And what did Levi think of this pizza? I’ll let this picture speak for itself (taken after dinner):

Grilled Cornmeal Crust Pizza with eggplant, summer squash, goat cheese, prosciutto, and caramelized onions

I can’t believe it’s October already. There’s finally a little chill in the air, and for the first time in ages I heard “chance of showers” on the weather.  Yay! It’s funny to think that at this time last year, I was 2 months pregnant and had a strong aversion to pizza and anything that involved cooked vegetables.

Anyway, so last Saturday was really lame. It might have had something to do with my trip to the dentist earlier that day, where I learned of some impending fillings that I must deal with in the near future  :(.  Then I was feeling down about being in a dinner rut, and being a poor meal planner.  Fast-forward to Sunday — a much better day.  It started with a productive morning at the climbing gym with my mom, and then out of the blue a wonderful dinner idea dawned on me while I was sipping my Black IPA from Santa Cruz Mountain Brewing.
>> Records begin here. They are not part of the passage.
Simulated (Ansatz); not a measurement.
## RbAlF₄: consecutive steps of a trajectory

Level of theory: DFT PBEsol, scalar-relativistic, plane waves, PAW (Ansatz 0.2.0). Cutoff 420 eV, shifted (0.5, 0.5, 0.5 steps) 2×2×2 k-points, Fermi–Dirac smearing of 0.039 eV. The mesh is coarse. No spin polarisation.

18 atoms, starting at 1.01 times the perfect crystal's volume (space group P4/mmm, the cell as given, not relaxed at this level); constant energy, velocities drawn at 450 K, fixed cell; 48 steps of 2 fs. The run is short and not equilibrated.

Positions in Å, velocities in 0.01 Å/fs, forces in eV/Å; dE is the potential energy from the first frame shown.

New Leaf Community Market sells these delicious cornmeal pizza crusts in packs of two. Aha! Two blank canvases on which to create the pizza of our dreams! We combined some grilled end-of-summer eggplant and summer squash with sliced fresh tomatoes, caramelized onions, goat cheese, prosciutto, fresh oregano, and a sprinkling of Parmesan. Aha! A simple dinner. Worthy of company even! Some good friends of ours were in town, so we invited them over, made a quick salad, threw the pizzas on the grill to warm and crisp up the crust, opened a bottle of organic red wine (thanks, guys!) and enjoyed our masterpiece. I was happy to end the weekend on a joyful note.

  • Caramelize the onions. Peel 1 small onion, cut it in half, then place cut side down and slice lengthwise. Coat the bottom of a wide sauté pan with olive oil and a little butter. Heat over medium high until oil is shimmering, then add your onions. Cook, stirring every few minutes, until the onions turn dark brown, but don’t burn. Turn the heat down if it looks like they’re going to burn. 1 onion took about 20-30 minutes to caramelize. When they look pretty much done, add a small splash of balsamic vinegar to bring out the taste of the onions and sprinkle them with a little kosher salt. Delicious.  Transfer to an air tight container and store in the fridge until pizza time.
  • Chop some prosciutto into little bits and fry in a little olive oil until lightly browned. Transfer to a small bowl. This can be done ahead of time as well.
  • Preheat a charcoal grill.
  • Slice the eggplant and summer squash and drizzle with olive oil. Grill until done and nice grill marks form. The squash takes a little longer than the eggplant. Set aside.
  • Make the pizza! Start with laying some thinly sliced fresh tomato on the crust, followed by the grilled eggplant and squash slices, some caramelized onions, prosciutto, goat cheese, fresh chopped oregano, and a sprinkling of Parmesan Reggiano. Place pizzas on the grill and cook until the crust is golden, about 12 minutes. Remove from grill, slice, and enjoy.

and of course, an updated picture of Levi, still in his PJs on a Sunday morning.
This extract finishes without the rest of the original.